Furthermore, the coalition has not added any diplomatic strength to the mission. These 45 countries make up less than 20% of the world’s population and do not make up the moral equivalent of the United Nations. Despite joining the coalition, the level of support for the U.S. in many of these countries is extremely weak–in only two countries in the world, the U.S. and Israel, is popular support greater than 50%. Support is no greater in the global multilateral institutions. Only three members of the United Nations Security Council and slightly more than one-half of all NATO members support the United States’ mission.

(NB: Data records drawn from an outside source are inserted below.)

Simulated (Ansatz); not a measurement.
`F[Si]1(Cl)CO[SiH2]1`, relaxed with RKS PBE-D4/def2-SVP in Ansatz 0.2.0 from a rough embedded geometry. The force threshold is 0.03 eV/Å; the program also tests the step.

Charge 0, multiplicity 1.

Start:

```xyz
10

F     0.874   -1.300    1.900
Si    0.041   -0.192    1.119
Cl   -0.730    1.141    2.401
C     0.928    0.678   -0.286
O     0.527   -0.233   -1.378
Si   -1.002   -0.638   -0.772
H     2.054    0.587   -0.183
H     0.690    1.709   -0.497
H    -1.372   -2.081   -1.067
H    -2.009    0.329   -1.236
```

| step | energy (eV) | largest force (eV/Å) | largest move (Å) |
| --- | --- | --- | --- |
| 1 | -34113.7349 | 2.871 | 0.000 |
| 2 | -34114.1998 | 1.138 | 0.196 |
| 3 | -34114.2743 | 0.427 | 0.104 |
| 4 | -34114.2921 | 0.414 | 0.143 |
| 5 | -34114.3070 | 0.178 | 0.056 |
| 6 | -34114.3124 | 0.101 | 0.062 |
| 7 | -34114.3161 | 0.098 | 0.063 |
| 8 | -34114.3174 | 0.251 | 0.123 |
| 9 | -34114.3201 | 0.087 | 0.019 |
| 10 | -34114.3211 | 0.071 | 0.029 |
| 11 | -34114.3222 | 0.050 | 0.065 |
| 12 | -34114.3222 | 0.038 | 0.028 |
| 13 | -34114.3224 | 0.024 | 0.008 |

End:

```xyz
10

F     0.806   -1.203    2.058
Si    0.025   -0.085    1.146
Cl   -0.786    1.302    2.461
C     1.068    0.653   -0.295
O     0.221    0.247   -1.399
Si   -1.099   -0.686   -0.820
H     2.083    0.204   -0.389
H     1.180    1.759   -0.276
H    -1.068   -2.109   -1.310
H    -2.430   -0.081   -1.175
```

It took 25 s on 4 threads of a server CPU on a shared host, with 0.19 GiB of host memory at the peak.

Finally, the coalition brings little economic strength to the effort. The first Gulf War cost roughly $60 billion of which the coalition members paid almost the entire costs of the war. No nation to date has offered any sort of economic assistance to the U.S. to pay for the escalating costs estimated between $100 and $200 billion.

It is also unclear how one becomes a member of the coalition. Some countries were apparently drafted. According to the Washington Post, officials of at least one of these countries, Colombia, were apparently unaware that they had been designated as a coalition partner. It is not known how many other governments first learned of their membership in the coalition through the media. Other support is lukewarm at best. For example, a spokesman for the Eritrean Foreign Ministry said to AFP, “We are not having any kind of involvement.”

The lack of democratic credentials in the coalition is also startling. Human rights, democracy, and corruption ratings by Freedom House, Transparency International, and the U.S. State Department illustrate the disconnect between pro-democracy rhetoric and the undemocratic reality of some of the coalition partners. Seventeen of the countries were measured to have “not free” or “partially free” democracies; twenty-four were found to have significant levels of corruption, and the U.S. State Department concluded that in nine nations, “The overall human rights situation remained extremely poor.”

Before the American public starts applauding the administration’s newfound commitment to assembling an international coalition to attack Iraq, it should put the partners’ participation in perspective. The coalition that Bush claims has more relevance than the UN is not a large group of democratic allies providing substantial military support and backed by public opinion at home. To the contrary, the assembled coalition is evidence of the international community’s opposition to war and the administration’s lack of commitment to democracy and human rights.